At just 16 years of age when she entered the 2016 Drywite Young Fish Frier Competition, Elise Boothroyd of Fochabers Fish Bar in Moray, Scotland, is the competition’s youngest competitor, proving it’s never too early to get started 

This has been my first experience of entering Drywite’s Young Fish Frier of the Year Competition and I really only put myself forward after I saw the entry form for one of the girls in the shop who entered last year. Reading that made me realise I knew a lot of the things that were being asked, for example about batter and potato prep and frying temperatures, so I thought I would enter. Obviously it gets more in-depth the further you get in the competition, so I didn’t even think I would place in the top ten, so to make the top five and then come second, I was just so shocked. 

It’s been great though because there have been some folk who have said I’m too young - I’m 17 now - to do certain things, but by being confident in a positive way, I’ve been able to show them that you can achieve things while you’re learning and growing.

For anyone unsure about entering this year, I would say just do it. Even if you think you aren’t ready, you will learn so much and you’ll get to meet a lot of great people who will be able to help you along the way.

Entering the competition also helps you understand all the different aspects there are to running a fish and chip shop, so not just the practical things like batter and potato prep, but the business side of things too. I’m beginning to understanding more about profit margins, for example, and it’s something I’m looking forward to learning more about in the future.

When I was at school there was never anything that really interested me, nothing really stood out, so when my mum and dad bought Fochabers four years ago, I started out by washing the dishes. I then moved onto the counter and from there I could see people frying and I would think I’d like to give that a go. I quickly realised I was quite good at it and so I could combine a hobby and a job at the same time.

It’s been a great learning curve for us all, in fact. My mum and dad knew nothing about running a fish and chip shop when they bought it. My dad attended a three day training course at the National Federation of Fish Friers and we have developed our business based on best practice. I’ve been fortunate to watch the shop grow from the bottom to Scotland’s No.1 takeaway in such a short time and see everyone develop along the way. 

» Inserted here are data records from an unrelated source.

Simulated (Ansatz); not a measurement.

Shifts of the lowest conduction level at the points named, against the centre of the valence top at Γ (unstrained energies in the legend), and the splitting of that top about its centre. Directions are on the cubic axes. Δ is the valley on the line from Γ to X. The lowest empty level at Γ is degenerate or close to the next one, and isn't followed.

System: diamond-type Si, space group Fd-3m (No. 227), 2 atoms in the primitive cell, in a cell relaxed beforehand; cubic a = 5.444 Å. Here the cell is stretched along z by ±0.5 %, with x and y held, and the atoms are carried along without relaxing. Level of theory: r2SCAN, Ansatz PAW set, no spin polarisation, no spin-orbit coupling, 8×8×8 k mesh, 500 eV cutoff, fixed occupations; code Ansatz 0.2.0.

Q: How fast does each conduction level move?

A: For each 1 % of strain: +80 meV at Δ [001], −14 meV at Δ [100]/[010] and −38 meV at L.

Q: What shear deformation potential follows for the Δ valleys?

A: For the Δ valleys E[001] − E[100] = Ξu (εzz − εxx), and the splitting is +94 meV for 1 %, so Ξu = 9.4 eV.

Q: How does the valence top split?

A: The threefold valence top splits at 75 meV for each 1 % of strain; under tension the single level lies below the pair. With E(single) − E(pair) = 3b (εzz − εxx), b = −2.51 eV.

One of the things that has helped us has been visiting other shops and it’s something I would encourage all young friers to do. You can pick up a lot of good ideas this way and nobody minds you taking them away with you. It’s also helped me realise that different things work for different shops. For example, our chip size is larger than most at 14mm x 20mm. I thought everyone else’s chips were really skinny, but when I realised that the recommended size was 14mm x 17mm, we tried it ourselves. It turned out that our customers liked the thicker chip, it was what they were used to, so we stuck with it. I realise now that’s one of the things that differentiates us from other shops and that’s actually important. Sometimes it’s good to be different.